Clive Staples Lewis (1888-1963), known as C.S. Lewis, was a British writer and academic renowned for his works on Christianity and best remembered today as the author of the children’s book series The Chronicles of Narnia, which famously includes the novels The Lion, the Witch and the Wardrobe (1950) and Prince Caspian (1951), among others. He graduated from Oxford University and taught there until 1954 when he became Chair of Medieval and Renaissance Literature at Cambridge University. A Grief Observed was originally published under the pseudonym N.W. Clerk and attributed to Lewis only after his death.

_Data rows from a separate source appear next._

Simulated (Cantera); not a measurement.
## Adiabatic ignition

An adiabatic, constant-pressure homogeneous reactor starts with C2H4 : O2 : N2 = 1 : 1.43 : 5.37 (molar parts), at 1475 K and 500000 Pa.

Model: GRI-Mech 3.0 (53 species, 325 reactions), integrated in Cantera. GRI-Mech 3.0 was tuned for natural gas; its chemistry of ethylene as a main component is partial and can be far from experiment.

A Grief Observed “is a stark recounting of one man’s studied attempts to come to grips with and in the end defeat the emotional paralysis of the most shattering grief of his life” (XV). Comprised of four chapters, the book chronicles Lewis’s progression through various stages of grief as he struggles to come to terms with the death of his wife. Each chapter describes a new phase of mourning, as Lewis explores his thoughts and feelings in unvarnished, deeply personal terms that encompass shock, anger and despair, and finally reach acceptance.
In the Foreword, Madeleine L’Engle contrasts her own bereavement following the death of her husband after a long life and marriage with Lewis’s experience of losing his wife at age forty-five, after a short marriage. Reading A Grief Observed showed L’Engle that while grieving is a very individual experience, there are universally-shared elements and feelings. L’Engle admires the honesty of Lewis’s text, especially his willingness to expose his anger at God.
Douglas Gresham provides background information about C. S. Lewis’s wife and Douglas’s mother, Helen Joy Gresham, the “H” of the book in the Introduction. Acknowledging the confusion of fact and fiction concerning their relationship, he asserts that “the most important part of the story pertaining to this book is simply a recognition of the great love that grew between them until it was an almost visible incandescence” (XVIII), even while both knew that due to Helen’s illness, her death was imminent.
In the beginning of the book, Lewis describes his initial shock in the immediate aftermath of H.’s death as grief descends over his existence, becoming, “the invisible blanket between the world and me” (3). He depicts his preoccupation with his loss and the isolating effects of grief, the fleeting moments when everything appears all right, followed by a plunge into despair. He worries about the effects of time on his memories of Helen, fearing that the distinct reality of Helen is slipping away, slowly being replaced by his curated images of her.
Lewis wonders where Helen is now and what she is experiencing. He rejects versions of heaven as an earthly paradise used to console the bereaved for having no basis in scripture. His previously-held beliefs have been shaken and turned upside down when he finds no solace in God. He questions how we know whether the dead are, in fact, at peace. Doubting the nature of—but never the existence of—God, Lewis questions previous assumptions of God’s benevolence, calling him the “Cosmic Sadist.”
Lewis experiences the guilt of moving forward while recognizing Helen would urge him to move on. He chronicles the recursive nature of grief, moving forward only to unexpectedly circle back to the profound pain of loss. He tries an intellectual approach instead: since he always knew that death was inevitable, why is it so painful?
As his grief unfolds, Lewis gains some perspective and is able to reflect on his experience. Lewis is stunned at his own self-absorption, realizing that he has been more focused on himself than Helen. He reflects on what she meant to him, and the nature of marriage and its relationship to God. Realizing that we are not able to understand God, Lewis is able to reconcile his grief with his faith, reaching a new understanding of the mystery of God, as well as an appreciation for what he has gained in the process: “In the end what shines through the last pages of his journal of grief is an affirmation of love, his love for [Helen] and hers for him, and that love is in the context of God’s love” (XI).